But this film has more in common with movies about teams of superheroes than simply a final Armageddon-like scene. The film is a bit like this year’s earlier Captain America: Civil War in that respect: a lot of characters vying for screen time who can only distinguish themselves in the short time they have by character-specific wisecracks or quirks or “super powers”—in this case throwing knives or shooting arrows. There is a great cast here, but they aren’t given much to play with in terms of characterization. Pratt brings some comic relief with his smart mouth and his tricks, but we never see what’s behind the smile. Hawke’s character could be quite interesting, but we aren’t given much to go on regarding the motivation for his conflicted character. Other than his being Mexican, we know nothing about Garcia-Rulfo’s character, except that he is a wanted man and that his grandfather fought on the Mexican side at the Alamo. Sensmeier and Lee have nothing to do at all other than be ethnic and kill a lot of people at the end. D’Onofrio, as always, adds a lot of strange quirks to his bear-like mountain man, and those things make him noticeable, even interesting, but they don’t give him a soul. We don’t know his backstory and don’t know what makes him the person he is. As for Sarsgaard, he drags himself through the part with a lackadaisical, even apathetic air, so superior to everything and everyone around him that his evil is chillingly detached. But even he has no backstory, and other than simple greed—and arrogance—it’s hard to see his motivations either.

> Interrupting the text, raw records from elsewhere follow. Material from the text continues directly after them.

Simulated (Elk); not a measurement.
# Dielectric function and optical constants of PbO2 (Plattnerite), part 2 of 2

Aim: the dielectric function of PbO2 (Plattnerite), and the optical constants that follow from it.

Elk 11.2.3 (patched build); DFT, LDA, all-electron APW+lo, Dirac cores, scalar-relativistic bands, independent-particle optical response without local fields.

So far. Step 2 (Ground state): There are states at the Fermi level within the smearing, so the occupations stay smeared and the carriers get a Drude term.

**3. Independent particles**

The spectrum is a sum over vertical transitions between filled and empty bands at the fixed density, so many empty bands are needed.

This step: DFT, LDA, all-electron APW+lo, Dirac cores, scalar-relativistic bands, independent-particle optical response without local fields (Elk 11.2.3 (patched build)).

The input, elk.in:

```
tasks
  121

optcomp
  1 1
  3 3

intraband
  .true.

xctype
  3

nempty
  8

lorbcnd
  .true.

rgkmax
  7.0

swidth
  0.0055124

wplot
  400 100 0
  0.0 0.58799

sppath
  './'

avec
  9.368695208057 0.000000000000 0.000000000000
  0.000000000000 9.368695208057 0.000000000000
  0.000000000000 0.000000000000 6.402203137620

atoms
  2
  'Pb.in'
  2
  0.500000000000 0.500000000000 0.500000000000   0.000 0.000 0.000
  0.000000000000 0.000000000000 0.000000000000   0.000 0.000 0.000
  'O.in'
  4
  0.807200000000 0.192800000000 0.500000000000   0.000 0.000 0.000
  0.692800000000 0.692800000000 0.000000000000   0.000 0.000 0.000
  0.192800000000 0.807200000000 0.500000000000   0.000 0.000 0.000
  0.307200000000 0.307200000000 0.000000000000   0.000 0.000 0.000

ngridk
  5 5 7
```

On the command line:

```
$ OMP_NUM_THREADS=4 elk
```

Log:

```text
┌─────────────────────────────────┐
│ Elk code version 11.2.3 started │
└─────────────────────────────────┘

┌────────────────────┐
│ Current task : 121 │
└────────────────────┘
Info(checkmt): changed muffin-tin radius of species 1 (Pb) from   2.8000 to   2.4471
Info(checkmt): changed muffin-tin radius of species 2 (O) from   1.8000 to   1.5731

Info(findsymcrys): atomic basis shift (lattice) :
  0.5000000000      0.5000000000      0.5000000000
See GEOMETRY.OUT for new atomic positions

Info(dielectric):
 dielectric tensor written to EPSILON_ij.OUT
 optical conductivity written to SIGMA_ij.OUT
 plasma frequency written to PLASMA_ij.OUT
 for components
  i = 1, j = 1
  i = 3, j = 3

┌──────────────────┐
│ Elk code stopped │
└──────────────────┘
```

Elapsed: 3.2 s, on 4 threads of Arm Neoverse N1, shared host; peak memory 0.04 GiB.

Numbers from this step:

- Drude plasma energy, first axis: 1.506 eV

Only Washington at times shows us glimpses of a life before, one that makes his quest to rid the west of Bogue more complex than the selfless sacrifice that ultimately seems to motivate the rest of the seven. It’s a decent performance but it certainly doesn’t rise to his Oscar-winning turn in 2001’s Training Day, where he was also teamed with director Fuqua and co-star Hawke. And the determined earnestness of Haley Bennett as the resolute widow also rises above the rest of the performances—we do know her background and her motivation, and she makes no bones about what’s on her mind when she hires Chisolm: “So you seek revenge,” he says to her. “I seek righteousness,” she answers him truthfully, and then adds. “But I’ll take revenge.” That being, one presumes, the only thing she can really expect to get from Chisolm and his wild bunch.

In the end, the film is entertaining and has its moments. The cinematography is often striking—westerns do, after all, have a lot to offer in that area. And yes, although the score teases you throughout with what seems like the buildup to Elmer Bernstein’s memorable and arresting “Magnificent Seven” theme from Sturges’ film only to stop short, you do get to hear it at the end over the credits, like a final exclamation point on the film. While this doesn’t measure up to Sturges’ film, and is a far cry from Kurosawa’s, Fuqua’s reimagined Magnificent Seven is a pretty good time. I’m feeling generous today, so I’m going to give it three Tennysons.